How The TARDIS Got Its Famous Dematerialization Sound

Image for article titled How The TARDIS Got Its Famous Dematerialization Sound

The sound of the TARDIS arriving is an unmistakable — and distinctive — sign that the Doctor is near. But, while the sound may be alien, it turns out that its origins are decidedly earthbound.


After looking at the series of keys that have opened up the famous blue box throughout the years, commenter simon-on-the-river3 pointed out that there was also another key that had a claim to be the first to belong to the TARDIS, though in a completely different way.

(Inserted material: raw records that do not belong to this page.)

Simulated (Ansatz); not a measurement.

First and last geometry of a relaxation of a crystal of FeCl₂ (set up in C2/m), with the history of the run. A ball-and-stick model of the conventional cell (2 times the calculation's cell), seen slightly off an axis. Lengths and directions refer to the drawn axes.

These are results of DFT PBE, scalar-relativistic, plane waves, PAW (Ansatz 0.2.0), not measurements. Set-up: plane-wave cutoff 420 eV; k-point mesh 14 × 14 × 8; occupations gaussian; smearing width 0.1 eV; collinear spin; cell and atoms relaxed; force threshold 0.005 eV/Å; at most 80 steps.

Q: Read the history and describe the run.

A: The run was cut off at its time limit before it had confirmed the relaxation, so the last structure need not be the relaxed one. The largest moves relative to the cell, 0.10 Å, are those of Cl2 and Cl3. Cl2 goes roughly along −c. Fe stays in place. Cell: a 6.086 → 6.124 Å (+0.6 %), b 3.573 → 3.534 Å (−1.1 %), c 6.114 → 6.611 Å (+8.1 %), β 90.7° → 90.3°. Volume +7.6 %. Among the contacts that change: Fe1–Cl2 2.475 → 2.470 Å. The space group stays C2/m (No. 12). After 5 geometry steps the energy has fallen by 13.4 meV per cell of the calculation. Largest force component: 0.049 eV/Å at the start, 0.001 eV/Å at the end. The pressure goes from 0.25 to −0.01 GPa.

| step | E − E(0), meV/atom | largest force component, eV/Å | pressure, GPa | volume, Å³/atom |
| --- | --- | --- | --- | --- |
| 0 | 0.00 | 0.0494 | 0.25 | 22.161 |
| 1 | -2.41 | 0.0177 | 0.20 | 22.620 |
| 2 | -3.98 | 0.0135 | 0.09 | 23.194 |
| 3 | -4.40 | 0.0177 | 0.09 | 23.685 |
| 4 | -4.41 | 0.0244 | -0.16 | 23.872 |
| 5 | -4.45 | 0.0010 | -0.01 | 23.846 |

The wheezing of the TARDIS was actually generated when Brian Hodgson, then the studio manager at theRadiophonic Workshop, dragged one of his house-keys along the strings of a broken piano. It's a story that Hodgson also confirms, and goes into detail on, in an interview with Radio Times:

"I remember a phrase about the 'rending of the fabric of time and space'. So I wanted a sort of tearing sound. What we definitely didn't want was a sound like an ordinary space rocket. When I first sketched it out there wasn't a rising note, but Desmond insisted we needed one or else it wasn't saying "spaceship" enough. So we put that in." The sound was generated using a broken-down piano frame. "It was standing up in the corner of the workshop with its strings exposed and I scraped a front-door key down the bass string. We recorded that and added loads of feedback."


Michael Munro

My dad was doing a lot of TV and radio acting during the '60s and he kept some of the sound effects apparatus they'd use for live "foley". One was a heavy wooden box with various doors, latches, drawers and keyholes etc. built into it, to cover all the times scripts called for those types of sounds. Gotta think it was more fun to do all that live and low-tech, than having virtually any sound available at the push of a button.